Join two data frames safely — safe

This function is a wrapper for the standard dplyr join functions and the pmdplyr inexact_join functions.

safe_join(x, y, expect = NULL, join = NULL, ...)

Arguments

x, y	The left and right data sets to join.
expect	Either `"1:m"` (or `"x"`), `"m:1"` (or `"y"`), or `"1:1"` (or `c("x","y")` or `"xy"`) - the match you expect to perform. You can specify this as the kind of match you expect to be performing (one-to-many, many-to-one, or one-to-one), or as the data set(s) you expect to be uniquely identified by the joining variables (`"x"`, `"y"`, or `c("x", "y")`/`"xy"`). Alternately, set to `expect = "no m:m"` if you don't care what join you're doing as long as it isn't many-to-many.
join	A `join` or `inexact_join` function to run if `safe_join` determines your join is safe. By default, simply returns `TRUE` instead of running the join.
...	Other arguments to be passed to the function specified in `join`. If performing an `inexact_join`, put the `var` and `jvar` arguments in as quoted variables.

Details

When performing a join, we generally expect that one or both of the joined data sets is uniquely identified by the set of joining variables.

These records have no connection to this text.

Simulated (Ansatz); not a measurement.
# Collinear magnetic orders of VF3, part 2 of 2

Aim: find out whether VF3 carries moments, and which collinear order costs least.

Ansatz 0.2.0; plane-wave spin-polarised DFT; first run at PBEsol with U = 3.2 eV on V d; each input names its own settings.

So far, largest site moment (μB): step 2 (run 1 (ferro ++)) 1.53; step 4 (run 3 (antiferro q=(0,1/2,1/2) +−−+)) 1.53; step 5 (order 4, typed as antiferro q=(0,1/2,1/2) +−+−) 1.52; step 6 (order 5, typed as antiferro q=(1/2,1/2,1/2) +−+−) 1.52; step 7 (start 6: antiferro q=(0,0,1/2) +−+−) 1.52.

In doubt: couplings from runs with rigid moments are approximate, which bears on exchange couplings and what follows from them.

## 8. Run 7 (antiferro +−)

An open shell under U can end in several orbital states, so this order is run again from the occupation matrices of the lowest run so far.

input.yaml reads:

If this is not true, the results of the join will often not be what you expect. Unfortunately, join does not warn you that you may have just done something strange.

This issue is especially likely to arise with panel data, where you may have multiple different data sets at different observation levels.

safe_join forces you to specify which of your data sets you think are uniquely identified by the joining variables. If you are wrong, it will return an error. If you are right, it will pass you on to your preferred join function, given in join. If join is not specified, it will just return TRUE.

Examples

# left is panel data and i does not uniquely identify observations
left <- data.frame(
  i = c(1, 1, 2, 2),
  t = c(1, 2, 1, 2),
  a = 1:4
)
# right is individual-level data uniquely identified by i
right <- data.frame(
  i = c(1, 2),
  b = 1:2
)

# I think that I can do a one-to-one merge on i
# Forgetting that left is identified by i and t together
# So, this produces an error
if (FALSE) {
safe_join(left, right, expect = "1:1", join = left_join)
}

# If I realize I'm doing a many-to-one merge, that is correct,
# so safe_join will perform it for us
safe_join(left, right, expect = "m:1", join = left_join)
#> Joining, by = "i"
#>   i t a b
#> 1 1 1 1 1
#> 2 1 2 2 1
#> 3 2 1 3 2
#> 4 2 2 4 2